Is anti-Zionism the new anti-Semitism?
The Anteaters for Israel began setup at 7 a.m., long before most students at University of California Irvine (UCI -- home of the Anteaters) had even crawled out of bed. Midterms be damned; the 60th anniversary of the modern Jewish state was a day away, and they wanted to celebrate. But even more, the Anteaters wanted to organize an inaugural response to the annual Palestinian Awareness Week, a parade of anti-Israel speakers that in May 2006 carried the theme, "Holocaust in the Holy Land."
The Anteaters' answer: iFest.
While vendors hawked art and clothes, hot links and Hawaiian coffee, Jewish students handed out postcards featuring a map of the Middle East placed over the body of a tanned, nearly naked man, with Israel represented by a Speedo-covered sliver: "Israel," the card stated, "it's not as big as you think."

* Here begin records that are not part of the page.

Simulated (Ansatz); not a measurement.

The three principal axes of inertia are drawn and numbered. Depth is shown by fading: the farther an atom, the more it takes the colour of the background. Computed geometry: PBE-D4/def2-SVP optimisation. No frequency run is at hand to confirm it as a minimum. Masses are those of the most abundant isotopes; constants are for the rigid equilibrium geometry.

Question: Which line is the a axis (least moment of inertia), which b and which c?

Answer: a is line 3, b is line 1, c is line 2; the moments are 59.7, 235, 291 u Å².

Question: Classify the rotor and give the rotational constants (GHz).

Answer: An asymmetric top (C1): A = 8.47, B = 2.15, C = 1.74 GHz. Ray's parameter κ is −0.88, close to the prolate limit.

Non-Jewish students, lured by the possibility of winning an iPod Touch, spent 60 seconds in a tunnel memorizing Israel's accomplishments. Sandwich boards lined Ring Road, the main walkway through campus, promoting Israel's softer side: humanitarian aid, democratic principles, agricultural advancements, technological achievements.
"I see a desert turned into an oasis, not only culturally or economically or politically but literally," said Zack Sher, a self-described "Larry David, curly hair, matzah ball soup on the weekend kind of Jew," who was promoting his spiritual homeland from inside a pink gorilla suit. "This is our chance to give Israel some positive visibility."
At UCI, positive visibility is the least Israel needs. For those involved in college Jewish life across the country, Irvine has become synonymous with campus anti-Semitism -- a holdover from the Second Intifada, a flashbang of anti-Israel speakers invited to campus by pro-Palestinian students.
Elsewhere the M.O. for attacking the Jewish state has evolved since anti-Israel campus activism first exploded onto the scene in 2002 during the Second Intifada. It has since taken root in academic departments and been emboldened by the outspoken criticism of a former U.S. president. Although many college campuses appear to have dropped the vitriol and the confrontational protests over Israel, the attacks on the Jewish state have moved deep inside the Ivory Towers. Despite an ethos that university students should question everything, many feel uncomfortable and unprepared in challenging their professors. Apathy, pro-Israel campus advocates say, is quietly eroding support for the Jewish state, even among Jews.
At UCI, the approach of Israel's opponents has long been less subtle. And yet, this is not your big brother's UCI.
When Daniel Alouan enrolled in 2000, he found campus life so uncomfortable he couldn't conceive finishing his degree in Irvine. Each week, he said, the Muslim Student Union (MSU) would bring another speaker to campus who would trash Israel and slander its supporters as Nazis. Fliers for Jewish fraternity Alpha Epsilon Pi and Hillel, apolitical ones that simply said "Shabbat Shalom," would conspicuously disappear from approved locations. Jewish students showed the fear in their faces.
"Every time you would go somewhere, they knew you were a Jewish guy, and they wanted to know that," Alouan said. "They never threw rocks; they would just call names and say stuff. They told me, 'Go to Russia where you came from.' My dad is from Lebanon and mom from Syria. But they think all Jews come from Russia."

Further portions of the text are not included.